What is the MAC address, how to find and protect it?
MAC address, the hard-coded sequence linked to every network adapter, is essential for simultaneous and smooth networking. All gadgets connected to the same network operate with individual combinations. These strings of letters and number values are identifiers that allow routers to recognize devices and connect them to the internet. Similarly to your IP address, MAC addresses can also reveal a lot about you. So, is it necessary to conceal them, or are they private enough?
What is a MAC address?
MAC (Media Access Control) address refers to the 48-bit serial number that differentiates your device from others. As opposed to dynamic IP addresses that change under specific circumstances, MAC addresses are permanent. Manufacturers hardwire them onto the computer’s network interface card (NIC). So, these hardware addresses are exclusive, and vendors assign unique combinations to each gadget released.

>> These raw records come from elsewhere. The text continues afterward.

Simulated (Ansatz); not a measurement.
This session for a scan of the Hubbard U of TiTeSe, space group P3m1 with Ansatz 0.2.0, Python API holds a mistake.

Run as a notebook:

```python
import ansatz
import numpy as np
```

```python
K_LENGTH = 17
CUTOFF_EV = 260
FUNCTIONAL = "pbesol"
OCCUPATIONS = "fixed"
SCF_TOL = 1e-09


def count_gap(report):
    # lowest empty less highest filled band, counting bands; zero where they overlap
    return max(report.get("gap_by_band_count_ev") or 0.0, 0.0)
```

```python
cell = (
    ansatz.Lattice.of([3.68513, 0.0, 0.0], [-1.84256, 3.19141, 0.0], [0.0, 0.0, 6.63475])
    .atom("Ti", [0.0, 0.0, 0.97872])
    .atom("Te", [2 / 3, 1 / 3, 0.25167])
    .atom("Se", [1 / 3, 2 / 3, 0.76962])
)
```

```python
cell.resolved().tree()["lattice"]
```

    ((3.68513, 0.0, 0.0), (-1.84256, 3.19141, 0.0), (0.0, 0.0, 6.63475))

However, there have been instances when devices with duplicate MAC identifiers ended up on the market. Vendors might reuse the same combinations and sell such products in different regions. The assumption is that such devices, scattered across the map, are unlikely to connect to the same network.
So, the MAC addresses of devices operating on the same network need to be unique. They guarantee smooth communication between all gadgets, including routers. When attempting to connect to the internet, your device transfers its MAC address to the router. After the identification process is complete, your router assigns the approved device a shared IP address. Hence, MAC addresses identify hardware and are for local use only, while IP addresses pinpoint entire networks globally.
How to find your MAC address?
The instructions for finding these combinations are relatively simple, but different for each operating system. Let’s discuss the route you should take on the most popular environments:
- Go to “Settings” and select “Network and internet.”
- Open the “Wi-Fi” section.
- You should see your MAC address under “Additional settings.”
- Go to “Settings” and pick “General.”
- Choose “About.” You should see your MAC address as the Wi-Fi address.
- Click on the Windows logo at the bottom left corner of your screen.
- Type “cmd” in the search bar and press “Enter” on your keyboard.
- Once the command prompt window appears, type “ipconfig/all” and press “Enter” again.
- You will see the MAC address next to each network adapter.
- Click on the Wi-Fi icon at the top right corner of your screen.
- Select “Open Network Preferences.”
- Choose “Advanced” and find the “Hardware” tab.
Can your MAC address be valuable to hackers?
Networks reserve the use of MAC addresses on the local level exclusively. However, sophisticated and far-reaching attacks might retrieve them. Exposed addresses can serve as tracking instruments, or be the tools for conducting even more devastating cyber raids. However, these combinations are seldom used for any form of authentication as they are inherently weaker than industry-standard practices.
- While it is more difficult to snatch your MAC address than the IP address, it is possible. Some large enterprises, governments, and organizations might create environments to make this possible. For instance, free Wi-Fi spots at various social gatherings tempt people to connect to them. As a result, you share your MAC address with whoever controls the network. This information can be the tool used to track people’s locations and their movements.
- When packets travel from point A to point B, they will include the MAC address of your router, not individual devices. In some cases, leaked addresses can be useful to hackers when they need to falsify it to access services.
- Peer-to-peer networking can leak a significant amount of information about you. Besides your IP address, the file-sharing systems can expose MAC addresses of your router as well. However, it is unlikely that this data will have the power to facilitate other attacks.
How to protect your MAC address?
- MAC address spoofing is a practice used to alter the hard-coded sequences. Originally, such factory-assigned combinations had to be permanent, immune to change. Over time, people found ways to replace these burned-in addresses with meaningless sequences that do not relate to actual devices. However, this change might disrupt some regular processes. For instance, your router might no longer recognize your device and refuse to connect it to the internet.
- A better solution is to perform MAC randomization, which allows your devices to go through random hardware addresses instead of keeping the factory-assigned one. Apple and popular Android vendors implement this technique in their products, but you might need to enable it manually.
- As a general rule, you should avoid connecting to unknown wireless networks. Enterprises might take advantage of your MAC address to keep track of your movements. While Wi-Fi spots are not inherently dangerous, they might become vulnerable if network managers do not secure them properly. If the data moves from one destination to another without any form of encryption, the network becomes unsecured. If you need to connect to an unknown Wi-Fi spot, a VPN will encrypt all data movements and prevent hackers from stealing and misusing it.